[Ecls-list] mapping invalid octet sequence to unicode private areas or others.

Fri Oct 25 08:50:29 UTC 2013

On Mon, 21 Oct 2013 15:46:48 +0200
"Pascal J. Bourguignon" <pjb at informatimago.com> wrote:

> Matthew Mondor <mm_lists at pulsar-zone.net>
> writes:
> > If you also mean that CLisp can also optionally do such conversions
> > transparently on request (or that its interface allows user code to do
> > this more efficiently), that's a good thing to know and I should look
> > at its implementation for ideas on the way it presents that interface.
> > I've added to my notes the link above, thanks a lot for your answer.
> 
> That's not the case, but it could be an additionnal option to the
> :input-error-action parameter of make-encoding.  In clisp the current
> options are:
> 
>     The :INPUT-ERROR-ACTION argument specifies what happens when an
>     invalid byte sequence is encountered while converting bytes to
>     characters. Its value can be :ERROR, :IGNORE or a character to be
>     used instead. The UNICODE character #\uFFFD is typically used to
>     indicate an error in the input sequence.

Sorry for not replying earlier, I wanted to make sure I had taken the
time to read the message properly.

In a way, CLisp options still seem good ideas, because it allows to
optionally ignore invalid sequences without the overhead of the
condition system when the code doesn't want to care...

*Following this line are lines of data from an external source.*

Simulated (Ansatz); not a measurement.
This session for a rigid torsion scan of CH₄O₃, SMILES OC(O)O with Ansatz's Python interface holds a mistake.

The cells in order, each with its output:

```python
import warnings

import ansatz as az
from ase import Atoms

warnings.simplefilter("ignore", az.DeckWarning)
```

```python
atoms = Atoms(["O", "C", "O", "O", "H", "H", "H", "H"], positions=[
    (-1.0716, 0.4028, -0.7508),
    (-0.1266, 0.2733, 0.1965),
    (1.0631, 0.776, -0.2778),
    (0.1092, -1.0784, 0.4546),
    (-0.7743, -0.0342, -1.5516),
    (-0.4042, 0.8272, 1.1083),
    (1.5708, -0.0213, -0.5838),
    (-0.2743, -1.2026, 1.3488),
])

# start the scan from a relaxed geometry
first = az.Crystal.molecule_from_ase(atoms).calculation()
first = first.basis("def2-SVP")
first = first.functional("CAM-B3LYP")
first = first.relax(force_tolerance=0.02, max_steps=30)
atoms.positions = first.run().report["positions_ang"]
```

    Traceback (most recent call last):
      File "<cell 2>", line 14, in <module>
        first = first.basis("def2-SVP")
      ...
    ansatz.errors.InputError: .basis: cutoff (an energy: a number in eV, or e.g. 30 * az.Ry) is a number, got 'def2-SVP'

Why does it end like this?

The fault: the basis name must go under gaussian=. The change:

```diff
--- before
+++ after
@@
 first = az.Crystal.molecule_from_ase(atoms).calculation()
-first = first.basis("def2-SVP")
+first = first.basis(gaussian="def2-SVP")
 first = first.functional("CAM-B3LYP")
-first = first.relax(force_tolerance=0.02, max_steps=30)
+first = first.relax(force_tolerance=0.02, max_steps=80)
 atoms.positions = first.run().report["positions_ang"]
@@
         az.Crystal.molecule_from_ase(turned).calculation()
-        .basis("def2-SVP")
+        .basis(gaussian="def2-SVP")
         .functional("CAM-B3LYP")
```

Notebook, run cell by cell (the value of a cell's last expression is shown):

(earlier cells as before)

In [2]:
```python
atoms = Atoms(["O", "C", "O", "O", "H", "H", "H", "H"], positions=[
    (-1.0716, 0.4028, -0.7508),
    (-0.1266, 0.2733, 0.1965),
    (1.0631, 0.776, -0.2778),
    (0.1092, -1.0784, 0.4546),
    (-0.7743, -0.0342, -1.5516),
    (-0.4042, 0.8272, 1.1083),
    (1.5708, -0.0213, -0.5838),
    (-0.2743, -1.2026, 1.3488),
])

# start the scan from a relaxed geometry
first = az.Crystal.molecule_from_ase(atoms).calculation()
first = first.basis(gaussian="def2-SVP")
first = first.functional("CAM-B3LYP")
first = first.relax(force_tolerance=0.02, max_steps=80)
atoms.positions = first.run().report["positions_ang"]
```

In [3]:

> There are several unicode private use areas:
> http://en.wikipedia.org/wiki/Private_Use_%28Unicode%29#Private_Use_Areas
> 
> So we could add `(:invalid-map ,first-character-or-code) as possible
> value for :input-error-action, with the constraint that
> 
>  (<= 0 
>      (typecase first-character-or-code
>         (character      (char-code first-character-or-code))
>         (unsigned-byte  first-character-or-code)
>         (t              -1))
>      (- char-code-limit 256))
> 
> 
> (There could be some additionnal constraints on the range, if there were
>  missing characters like in eg. ccl:
> 
>     clall -r '(length (loop for i below char-code-limit
>                           unless (ignore-errors (code-char i)) collect i))'
> 
>     Armed Bear Common Lisp         --> 0
>     Clozure Common Lisp            --> 2050
>     CLISP                          --> 0
>     CMU Common Lisp                --> 0
>     ECL                            --> 0
>     SBCL                           --> 0
> ).
> 
> To use private areas, the user could restrict first-character-or-code be
> of type:
> 
>          `(or (integer #xe000   ,(- #xf8ff -1 256))
>               (integer #xf0000  ,(- #xffffd -1 256))
>               (integer #x100000 ,(- #x10fffd -1 256)))
> 
> but we can allow any character range.  0 would be useful to consider
> invalid byte sequences as encoded in iso-8859-1.
> 
> 
> An additionnal :output-invalid-map parameter would specify the same for
> the reverse on output.

I will probably have to re-consult the above again, I'm keeping it in
my notes.  If I remember, for "UTF-B" a surrogate UTF-16 range has
usually been used (#xDCxx) to store individual octets considered invalid
UTF-8 sequences.

> Finally, another option to :input-error-action could be to take a
> (function (input-stream octet-vector) (values &optional (or character
> string))) octet-vector being a vector of invalid bytes read so far from
> the stream.  The function could further read bytes, and either build and
> return a character or string, return no value (ignoring the read bytes),
> or signal an error.
> 
> :output-invalid-map could take a 
> (function (output-stream unencodable-character))
> that could do whatever it wants to encode, replace or ignore the
> unencodable-character on the output-stream.
> 
> 
> 
> So I guess :utf-8b could be defined as designing:
> 
> (make-encoding :charset :utf-8 :input-error-action '(:invalid-map 0))
> 
> or equivalently:
> 
> (make-encoding :charset :utf-8
>    :input-error-action (lambda (stream octet-vector)
>                           (map 'string (function code-char) octet-vector)))

This is interesting as it provides an alternative to conditions to
provide custom handling, while also allowing them for legacy code (or
code which structures better using them).
-- 
Matt